Cruz has been calling on fellow Republicans to block the House-passed stopgap spending bill that defunds the president’s 2010 health care law because he sees the vote as a way to prevent Senate Majority Leader Harry Reid, D-Nev., from stripping out the Obamacare funding blockade.
But a GOP-led filibuster puts many Republicans in the tough spot of opposing a bill they actually support while also likely causing a government shutdown. Any vote to filibuster is likely to come before Reid moves to strike the Obamacare defunding language.
“Sen. McConnell supports the House Republicans’ bill and will not vote to block it, since it defunds Obamacare and funds the government without increasing spending by a penny. He will also vote against any amendment that attempts to add Obamacare funding back into the House Republicans’ bill,” said Don Stewart, spokesman for the Kentucky Republican. “If and when the Majority Leader goes down that path, Washington Democrats will have to decide — without hiding behind a procedural vote — whether or not to split with their leadership and join Republicans and their constituents in opposing the re-insertion of Obamacare funding into the House-passed bill.”
Sen. Lindsey Graham, a South Carolina Republican who is up for re-election and faces a tea party challenge, didn’t mince words about the problem with the tactics being employed by his fellow GOP senators.
“I think we’ll take up the House bill because it’s a good bill. I can’t imagine filibustering the bill that I like from the House. There will be a vote to take out the defunding of Obamacare. It will be a majority vote,” Graham said Monday on Fox News. “And I’m hoping some Democrats will side with all Republicans to keep the defunding in place, but I doubt it.”

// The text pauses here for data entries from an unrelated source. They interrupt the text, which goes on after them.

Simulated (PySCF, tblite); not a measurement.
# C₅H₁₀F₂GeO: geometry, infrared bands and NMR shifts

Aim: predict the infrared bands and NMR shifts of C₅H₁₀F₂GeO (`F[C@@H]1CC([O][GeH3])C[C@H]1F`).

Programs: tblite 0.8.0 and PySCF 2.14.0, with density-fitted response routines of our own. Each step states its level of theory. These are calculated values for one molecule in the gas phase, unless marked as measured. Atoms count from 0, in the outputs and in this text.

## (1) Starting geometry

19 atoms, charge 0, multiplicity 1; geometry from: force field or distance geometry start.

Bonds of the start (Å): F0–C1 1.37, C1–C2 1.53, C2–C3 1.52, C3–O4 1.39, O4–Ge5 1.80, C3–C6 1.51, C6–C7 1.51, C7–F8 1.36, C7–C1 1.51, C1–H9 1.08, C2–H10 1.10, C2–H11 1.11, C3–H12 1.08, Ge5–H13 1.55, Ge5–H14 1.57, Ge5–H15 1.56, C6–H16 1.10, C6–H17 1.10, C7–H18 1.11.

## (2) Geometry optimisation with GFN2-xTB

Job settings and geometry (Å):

But Cruz has been pressing his case hard, taking to the Senate floor Monday.
“It is our obligation to our constituents to do everything we can to prevent the majority leader from funding Obamacare with just 51 votes. Any member of this body that votes for cloture on this bill will be voting to allow the majority leader to fund Obamacare on 51 votes,” Cruz said. “I think that vote’s a mistake.”
In this case, Senate rules will allow Reid to move to strike the language defunding Obamacare with just a simple majority after limiting debate on the House-passed legislation. Cruz sought to prevent Reid from doing that on Monday by offering two unanimous consent requests — one to pass the House bill unchanged and another to set up an artificial 60-vote threshold for any amendment votes.
Reid shot that down quickly, even though Cruz’s objective was plain: to bait the majority leader into objecting so he could accuse Democrats of causing any subsequent government shutdown.
But beyond worrying about the wisdom of causing a government shutdown over Obamacare, some Senate Republicans are also grumbling that the Texas Republican and his allies have picked the wrong fight and should be pushing to lower the $986 billion spending cap included in the House bill.
Some Senate Republicans do not support the underlying House bill but may vote with Democrats against a filibuster — a situation that has made the expected test vote harder to predict.
For example, Sen. Tom Coburn, who has argued that Republicans should insist on a post-sequester spending level of $967 billion for the next fiscal year, said Sunday that Cruz and his colleagues are distracting from what should be “the real focus.”
“So the real issue is we’re not talking about something that Republicans can win on, which is, for the first time since the end of the Korean War we will have actually decreased discretionary spending in this country two years in a row, which is a real achievement, and we haven’t even touched the surface of the waste and fraud that is out there,” the Oklahoma Republican said on CBS’ “Face the Nation.”
Coburn has an assortment of like-minded lawmakers on the funding question. Six senators joined with Coburn and Sen. Jeff Flake, R-Ariz., on a letter calling on Reid to put a CR at the $967 billion level.
What has frustrated some dedicated fiscal conservatives is that a few tea-party-affiliated groups have conceded in private correspondence with other conservatives that they’re less concerned with spending levels than about cutting funding for Obamacare. Tea Party Patriots is one such group, demonstrating a commitment to the defunding effort at the expense of having the broader spending debate.
There are groups siding with Coburn and company, however. The National Taxpayers Union, for instance, sent a letter to senators last week highlighting what they view as the importance of the $967 billion spending level.
“Attempts by Congress to peg spending above this level would result in the Office of Management and Budget (OMB) issuing a sequester order within 15 days of the end of the current session. While it is true that taxpayers might yet achieve the savings they so urgently need, temporarily postponing the cuts and relying on the sequestration mechanism would give government agencies less time to adjust to the spending limits imposed by the law,” NTU Vice President Brandon Arnold wrote.
One Republican aide not aligned with Cruz or Coburn said that senators in both camps will have the opportunity to define their votes on that big test vote that’s expected to come Friday. Of course, Republican aides expect Reid to use a procedural maneuver called “filling the amendment tree” to prevent Coburn or anyone else from offering amendments to reduce the funding level.